OMG I have found my tribe! 5 years ago I got the opportunity to move back into the field that I was qualified for and experienced in. However, despite being educated to Masters level, with numerous other relevant qualifications, I have been passed over every time (by my manager who doesn't have a degree) for someone half my age, with a fraction of the experience and qualifications. Well I will be 60 next year but I think I still have a lot to offer?
I CBA either. I've got into the habit of staying in bed, logging onto Teams and just clicking often enough to show that I am available. However, my managers (as above) and the one with one A level, have got it into their heads that I not available enough so must be shirking. The reality is that my work output exceeds anyone else at my level in the team!!
I think the WFH issue has been compounded by useless manager who can't deal with the fact they can't see you there at your desk. I've had plenty of unproductive days at my desk same as WFH. In my case it's become pick, pick, pick, eg why didn't you put your out of office on even though you were only out for a couple of hours, you logged in half an hour to this meeting (yeah, I had connection problems!!), I don't like how you worded your out of office message... Or when I (must have?) looked bored in a meeting (well it was about stats and well boring!), team manager lit on me with a question - clearly believing, like a teacher in school, that I hadn't been listeninh - but boring as it was, I had in fact been listening and was able to respond, much to her disappointment lol!
I am so sick of being micro-managed via Teams that I am taking some time out of work. It's messing with my mind. I feel 'controlled' by the machine - that what was intended to be a communication tool is being used as a surveillance device!! I was accused in a Teams meeting of not having been online for weeks - but I pointed out, I wad online with them when they made the accusation!!

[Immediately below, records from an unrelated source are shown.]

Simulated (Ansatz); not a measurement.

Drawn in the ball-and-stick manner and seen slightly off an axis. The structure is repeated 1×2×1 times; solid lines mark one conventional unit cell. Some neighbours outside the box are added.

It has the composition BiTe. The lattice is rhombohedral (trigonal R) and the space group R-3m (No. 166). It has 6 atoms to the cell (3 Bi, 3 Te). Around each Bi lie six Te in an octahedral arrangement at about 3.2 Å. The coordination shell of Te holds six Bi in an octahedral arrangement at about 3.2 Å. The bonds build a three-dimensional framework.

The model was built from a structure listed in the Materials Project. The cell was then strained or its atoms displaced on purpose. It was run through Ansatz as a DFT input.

I have had enough - I don't want to do this anymore! Half of what I do is essentially people bitching about each other. I am fed up with the corporate scenario, with all these pointless managers competing with each other to see who can be the biggest ass-kisser, while wanting to stab each other in the back!! With WFH, yes, I do feel a bit isolated but on the plus side, I am away from all the posturing, politicing, showing off, faux sentiments...
I CBA with work, omg how I wish I could get a redundancy package, I would literally kill for that lol - and now I CBA with home either. If I could go to bed with my Blissy silk pillowcase, my Chunky Couture blanket and my phone, I'd happily do that. Can't though, with family and my much loved pet slowly dying before my eyes. Work, I f*ckin hate you!!!!